I believe that heaven is for real—at least that the promise of an everlasting conscious physical existence in the presence of God is real. But I think that Christians have confused eschatological literature that foretell of the end times (e.g., Revelation, Daniel, and some parts of the gospel) with what we’re called to hope for. Go back and read the gospel—all four accounts. How often does Jesus talk about coming away to live with him in paradise? Sure, it’s in there, but it’s not in there a lot. Jesus seems far more interested in the establishment of God’s kingdom here on earth. So what are we really supposed to be waiting for?

Yesterday, I preached a sermon on John 17:3. Jesus said, “And this is eternal life, that they may know you, the only true God, and Jesus Christ whom you have sent.” If you didn’t hear it yesterday, you can read it or listen to it here. In that sermon, I compare the Church’s expectation of heaven with the Church’s condemnation of Galileo in the 17th century. Essentially, I ask, “What if we’ve been wrong about the central hope of the Christian life for centuries?” But that doesn’t mean I don’t believe in heaven. I just don’t believe that the Church is talking about heaven in the right way.

We should take Jesus at his word: eternal life is knowing God and Jesus. And knowing God and Jesus isn’t about floating around in some cloud castle where the music is played on the lyre and harp and the fried chicken is out of this world. Jesus didn’t come to earth in order that we might experience the best of this life for eternity. Heaven isn’t golf every day, no taxes, and dessert for breakfast. Heaven—even the word itself has become distracting—is supposed to be the representation of the fulfillment of God’s promises. Knowing God means knowing that we’re loved. Does that love last forever—even beyond death? Absolutely. Do I believe in the physical resurrection? Absolutely. Do I believe that there is a pearly gate? Do I believe that St. Peter will be there to check me in? Do I believe that a four-year-old boy who was undergoing an emergency appendectomy was given insight into what heaven is really like? No, no, and no.

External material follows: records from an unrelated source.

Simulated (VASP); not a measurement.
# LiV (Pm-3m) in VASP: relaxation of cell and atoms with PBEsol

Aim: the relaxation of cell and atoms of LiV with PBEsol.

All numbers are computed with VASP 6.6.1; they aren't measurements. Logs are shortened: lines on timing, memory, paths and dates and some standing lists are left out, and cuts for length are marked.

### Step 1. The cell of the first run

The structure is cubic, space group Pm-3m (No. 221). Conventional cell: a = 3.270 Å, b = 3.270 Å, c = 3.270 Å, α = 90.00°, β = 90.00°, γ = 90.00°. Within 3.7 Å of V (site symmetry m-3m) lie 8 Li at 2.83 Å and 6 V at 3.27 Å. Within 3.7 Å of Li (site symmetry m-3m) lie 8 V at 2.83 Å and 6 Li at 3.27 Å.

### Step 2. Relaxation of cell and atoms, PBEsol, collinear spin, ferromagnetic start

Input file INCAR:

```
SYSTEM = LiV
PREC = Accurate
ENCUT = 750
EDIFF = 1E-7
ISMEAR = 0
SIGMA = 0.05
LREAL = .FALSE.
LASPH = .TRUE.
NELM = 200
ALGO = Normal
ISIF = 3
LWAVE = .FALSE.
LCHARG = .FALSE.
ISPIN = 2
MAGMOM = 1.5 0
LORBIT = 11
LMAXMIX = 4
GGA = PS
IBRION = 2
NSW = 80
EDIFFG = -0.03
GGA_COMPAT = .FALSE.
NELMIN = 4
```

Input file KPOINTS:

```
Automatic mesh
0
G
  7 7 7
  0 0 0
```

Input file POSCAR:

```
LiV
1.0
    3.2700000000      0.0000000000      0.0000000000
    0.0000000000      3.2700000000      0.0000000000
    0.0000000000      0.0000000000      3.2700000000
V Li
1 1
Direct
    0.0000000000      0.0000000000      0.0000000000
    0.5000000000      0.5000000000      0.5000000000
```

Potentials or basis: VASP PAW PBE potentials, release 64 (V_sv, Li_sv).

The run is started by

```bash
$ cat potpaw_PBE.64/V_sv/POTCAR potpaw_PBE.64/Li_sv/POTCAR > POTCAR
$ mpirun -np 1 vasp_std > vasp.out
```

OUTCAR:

For millennia, the problem with religion has been that people become too specific in their hopes. Pretty soon, that increasing specificity results in a religion that is out of step with the culture of the day. And that is how religions die. What are we hoping for? If God’s deepest promise to us really is a life in the clouds, we’re in big trouble. Yes, it’s about resurrection, but let’s not tell the world exactly what heaven is going to be like. And let’s get all those images of what heaven will be like out of our heads. They’re almost certainly wrong. Get back to the basics. Know God. Know that you are loved. Trust that that love will follow you even to the other side of death. That is eternal life—nothing else.